William Bebee and Otis Barton with Bathysphere Source: Wildlife Conservation Society Library

The Ocean is needlessly neglected. Less than five per cent of it has been explored. Even worse, we don’t care about what we don’t know. Cognizant of the immense hidden potential in the Ocean, the government of India approved the Deep Ocean Mission at a total budget of ₹4,077 crore ($480 mn) for five years. For the first phase, spanning three years from 2021 to 2024,  a budget of ₹2,823.4 crore ($ 332 mn) has been earmarked.

Manned Submersible is critical for conforming to environmental norms, especially when commercial exploitation is outsourced to contractors. Seabed resources are a common preserve of humanity, and every nation is obligated to conform to the UNCLOS.

“All seabed activities undertaken by contractors outside the continental shelf are regulated by the ISA and sponsored by states. Hence, manned submersibles like the Matsya 6000 will play a critical role for State agencies to monitor the compliance of contracts, which may not be feasible with ROVs. “

Matsya 6000 has been developed by the National Institute of Ocean Technology (NIOT), Chennai, an autonomous institute under the Ministry of Earth Science (MoES). Established in November 1993, NIOT has an enviable spectrum of mandates. Virtually all domains of ocean research is undertaken, including ocean-based renewable energies, ambient noise measurements, underwater communication, coastal surveillance, acoustic imaging, marine biotechnology, met-ocean and tsunami observation, beach restoration and shoreline management.
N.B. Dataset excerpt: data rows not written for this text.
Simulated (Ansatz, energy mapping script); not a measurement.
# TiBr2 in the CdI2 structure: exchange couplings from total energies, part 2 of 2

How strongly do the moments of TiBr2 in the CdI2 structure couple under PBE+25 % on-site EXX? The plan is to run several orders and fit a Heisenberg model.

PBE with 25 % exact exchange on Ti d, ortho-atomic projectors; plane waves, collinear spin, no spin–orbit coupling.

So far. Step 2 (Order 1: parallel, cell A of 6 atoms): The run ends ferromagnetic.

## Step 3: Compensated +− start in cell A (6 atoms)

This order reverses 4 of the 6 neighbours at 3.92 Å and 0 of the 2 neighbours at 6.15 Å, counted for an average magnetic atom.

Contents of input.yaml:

However, deepsea mining is the most cutting-edge of them all, as it provides solutions for Indian industry and helps them conflate the Prime Minister’s vision of “Blue Economy” and “Clean Energy”. But NIOT alone cannot achieve this vision. Critical metals will have to be extracted from PMNs and PMSs. Countries in possession of such niche technology do not normally share them. Hence, India will have to develop its own extraction technology and plants.

For minerals and materials research, a Common Research and Technology Development Hub (CRTDH) has been created in the CSIR-IMMT (Institute of Minerals & Materials Technology) at Bhubaneswar. CSIR-IMMT has procured a Transmission Electron Microscope (TEM) that will help characterise magnetic nanoparticles by evaluating the material structures, phase composition, and texture.

Once the extraction technologies are proven, private industries must create profitable ventures for the mass production of critical metals. Incidentally, a Udaipur-based company, Hindustan Zinc Limited, has already demonstrated the capacity to extract copper, nickel and cobalt from 500 kg nodules daily.

The estimated potential of polymetallic nodule resources is 380 million tonnes. It is expected to contain 4.7 million tons of nickel, 4.29 million tons of copper, 0.55 million tons of cobalt and 92.59 million tons of manganese. India renewed its PMN contract with the ISA for another five years in 2022 to tap the immense wealth lying on the seabed. A contract to explore PMSs from Central and South-West Indian Ridges (SWIR) was signed with the ISA in 2017 for 15 years.

Hence, launching India’s Matsya 6000 vehicle to a depth of six kilometres will be a significant milestone. However, several other challenges are ahead before India realises a viable seabed-based blue economy and clean energy. The way forward would be to:

  • Build ships that can extract large volumes of nodules from the ocean floor.
  • Indiginise or collaborate with global companies for extraction equipment.
  • Develop in-house technology for extraction of metals from seabed nodules.
  • Identify industries that can process these nodules and extract critical metals.
  • Integrate a financially viable subsea mining value chain that will link ocean extraction, transportation, onshore production and markets.
  • Expand exploration to other known areas in the Pacific, like the Northwest Pacific Ocean and Clarion-Clipperton Zone (CCZ).